The sixth annual Poet’s Summit, held Saturday at the Columbia Museum of Art, rendered audiences inspired by the captivating poetry and the creative open-mic performances.
The event brought poets and the community together for an unforgettable day of literature.
Charlene Spearen, the associate director of SC Poetry Initiative, said Poet’s Summit was a visionary idea from Kwame Dawes, who first shared his idea with her when she was in graduate school.
“Kwame explained that South Carolina did not have a central core organization or any type of entity that could bring together those citizens in our state that are interested in poetry via writing poetry, via sharing news, putting into news about poetry,” Spearen said. “It was through that seed that the Poetry Initiative began.”

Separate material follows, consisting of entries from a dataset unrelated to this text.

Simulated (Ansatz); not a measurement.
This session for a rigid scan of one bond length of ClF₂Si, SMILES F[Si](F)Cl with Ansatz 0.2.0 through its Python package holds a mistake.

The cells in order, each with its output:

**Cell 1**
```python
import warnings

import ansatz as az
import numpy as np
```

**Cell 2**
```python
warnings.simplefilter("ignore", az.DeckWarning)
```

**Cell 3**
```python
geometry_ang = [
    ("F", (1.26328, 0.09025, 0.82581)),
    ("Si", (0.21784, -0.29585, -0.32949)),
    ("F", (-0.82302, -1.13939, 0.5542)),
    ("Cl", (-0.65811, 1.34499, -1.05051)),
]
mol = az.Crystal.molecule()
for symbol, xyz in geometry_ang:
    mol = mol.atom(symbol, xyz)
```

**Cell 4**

After word spread slowly and USC’s English department gave the initiative a small allotment, the group began talking to well-known poets to bring them to the state.
So far internationally known poets, including Li-Young Lee, Terrence Hayes, Elizabeth Alexander, Rosanna Warren and Sharon Olds, have shared their work in Columbia in addition to the poetry of young emerging writers.
“The beauty of poetry today is that in most instances it’s narrative: it’s telling stories, it’s sharing stories, it’s taking you to places that the human connection is,” Spearen said. “One of the things we look at that really defines the Initiative is bringing in as many voices as we possibly can. The stories will resonate on a personal level and human level.”
Spearen said she doesn’t know what the next ten years will bring, and that the Initiative’s hope is being challenged.
“It’s the young poets that sit down and begin to work out conflict and the moments that perplex them by the writing of the word and the sharing of that word,” Spearen said. “We have in our state a spoken word or page poet. They may use language in different ways, but it’s language, it’s words, using words in a way that creates art.”
Spearen said the event had over 100 people in attendance for the sharing of words, thoughts and images.
“The idea of risk which is the focus of this summit is part of the world we’re living in today,” Spearen said. “I think that our young people are being challenged in that perspective. I think that is what poetry helps us do.”
Bhavin Tailor, a poet and teacher said “We’re here for the Poet’s Summit today and we’ve got Sharon Olds, who is a phenomenal poet, she’s won so many different awards around the country and over the world and DeLana Dameron, winner of 2008 Poetry Initiative Book Award. The event today is about the art of risk, risk-taking and writing.”
Tailor said he has been writing poetry for nine years, an essential act for him. He teaches many poetry workshops and stresses to his students that their words have weight.
Sierra Young, a Poet’s Summit attendee, said she attended the event because she has aspirations to be a screen writer and finds poetry and its writers inspiring.
“I’ve only done a couple of half-written manuscripts, which is really not a whole lot. I wanted to get an idea of how the form of writing takes place, how the thought process is done. The speakers spoke about how their thought processes.” Young said.
Worthy Evans, 2009 Poetry Book contest winner, described what writing and poetry mean to him.
“I’m relativity new to poetry,” Evans said. “I’m not a stranger to writing, but it’s the community and getting people into a room that I’m interested in and I like this. It takes a lot to break through the mundane. You all the sudden find something of value in it and you can write it.”